The settlers performed acts deemed provocative by Palestinians in the mosque courtyard, and were given explanations about Solomon's Temple – also known as the First Temple.
The Israeli settlers then read Talmud verses out loud.
Israeli forces arrested al-Aqsa Mosque guard, Muhammad al-Salhi, after he was assaulted while approaching the settlers.
The Israeli settler finally left the sacred site through the Chain Gate (Bab al-Silsileh).
The occupied Palestinian territories have witnessed new tensions ever since US President Donald Trump announced his decision on December 6 last year to recognize Jerusalem al-Quds as Israel’s capital and relocate the US embassy in Israel from Tel Aviv to the occupied city.
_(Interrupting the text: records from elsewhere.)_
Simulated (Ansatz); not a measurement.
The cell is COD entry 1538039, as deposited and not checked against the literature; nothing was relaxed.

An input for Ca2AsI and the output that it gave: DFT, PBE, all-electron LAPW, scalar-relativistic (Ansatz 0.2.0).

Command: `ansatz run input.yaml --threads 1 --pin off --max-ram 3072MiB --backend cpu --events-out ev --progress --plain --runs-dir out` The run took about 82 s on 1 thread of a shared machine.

The dramatic shift in Washington’s policy vis-à-vis the city triggered demonstrations in the occupied Palestinian territories, Iran, Turkey, Egypt, Jordan, Tunisia, Algeria, Iraq, Morocco and other Muslim countries.
On December 21, the United Nations General Assembly overwhelmingly voted in favor of a resolution that calls on the US to withdraw its controversial recognition of Jerusalem al-Quds as Israeli “capital.”
In an attempt to avert the resolution, Trump had warned that “we’re watching,” threatening reprisals against countries that backed the measure, which had earlier faced a US veto at the UN Security Council.
Israel, however, rejected the world body’s resolution while thanking Trump for his decision to move the US embassy from Tel Aviv to Jerusalem al-Quds.
According to Press TV, on January 18, the United States reneged on a pledge to contribute $45 million to the United Nations Relief and Works Agency for Palestine Refugees in the Near East (UNRWA), which supports more than 5 million registered Palestinian refugees and their descendants.
The announcement to cut aid to Palestinian refugees came after the US president made a threat to cut off aid to the UN’s Palestinian refugee agency.
In a series of tweets on January 2, Trump said that the US paid “the Palestinians hundreds of millions of dollars a year” and yet gets “no appreciation or respect.”
“But with the Palestinians no longer willing to talk peace, why should we make any of these massive future payments to them?” he asked.